When Finnish director Jalmari Helander saw his new film Big Game at the Toronto International Film Festival’s Midnight Madness, he was reduced to tears.

“It was one of the nicest moments of my life,” he says on the line from Helsinki. “It was a really big theatre with a lot of people and they were giving it applauses in the middle and shouting and really loving the film. I was crying in my seat with pure happiness. It was really amazing.

“If you think about rock stars, they play for an audience and get feedback at all times. But for a moviemaker it’s really, really rare you can see the reaction of the audience.”

The movie is a 80s style POTUS-with-a-problem action flick starring Samuel L. Jackson as the U.S. President stranded by terrorists in the wilds of Finland. He’s kept alive by Oskari (Onni Tommila) a teen who demonstrates his bravery by keeping the president alive despite great odds.

Big Game is an homage to the kinds of movies Helander grew up watching, “the old Indiana Jones films or Spielberg.” The kind of films, he says, that “stretch the limits of what’s believable and what’s not.”

Being a director, he adds, also gives him the chance to impart the euphoric feeling he felt the first time he saw Escape from New York or Die Hard.

“That’s the reason I want to make movies, to try and give the same feeling to someone else.”

Big Game’s star is Jackson, but the movie’s beating heart is Helander’s nephew and favourite actor Onni Tommila, who was just thirteen when he shot the film.

The role is very physical, but Onni says the one stunt he was allowed to do was cut from the film and “when I am shooting with the bow that was done in a green screen. It wasn’t that cool.”

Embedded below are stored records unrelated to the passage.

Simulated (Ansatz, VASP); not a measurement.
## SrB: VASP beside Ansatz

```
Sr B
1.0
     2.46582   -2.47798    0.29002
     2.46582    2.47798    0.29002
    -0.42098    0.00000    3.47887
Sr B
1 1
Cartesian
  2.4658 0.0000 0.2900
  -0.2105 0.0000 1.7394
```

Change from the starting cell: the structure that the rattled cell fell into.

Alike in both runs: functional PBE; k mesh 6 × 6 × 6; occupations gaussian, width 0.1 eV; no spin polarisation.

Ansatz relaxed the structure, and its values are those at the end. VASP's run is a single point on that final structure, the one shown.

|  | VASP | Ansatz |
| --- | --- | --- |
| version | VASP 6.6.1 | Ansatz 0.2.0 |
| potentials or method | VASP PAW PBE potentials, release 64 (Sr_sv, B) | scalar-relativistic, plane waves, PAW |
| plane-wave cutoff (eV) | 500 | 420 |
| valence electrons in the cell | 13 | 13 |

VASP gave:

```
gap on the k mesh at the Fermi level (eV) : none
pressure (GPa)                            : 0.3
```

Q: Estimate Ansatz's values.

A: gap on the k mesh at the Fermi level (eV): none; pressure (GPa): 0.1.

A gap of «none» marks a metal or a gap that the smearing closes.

What was cool was working with his co-star. Just not the one you might expect. “At first I was nervous in front of Samuel L. Jackson but in the end I think I was more nervous in front of my father.” His dad co-stars as a villager and they share several scenes together. “I want him to feel like… I can’t explain it. In some ways working with my father is harder, but in another way it is easier.”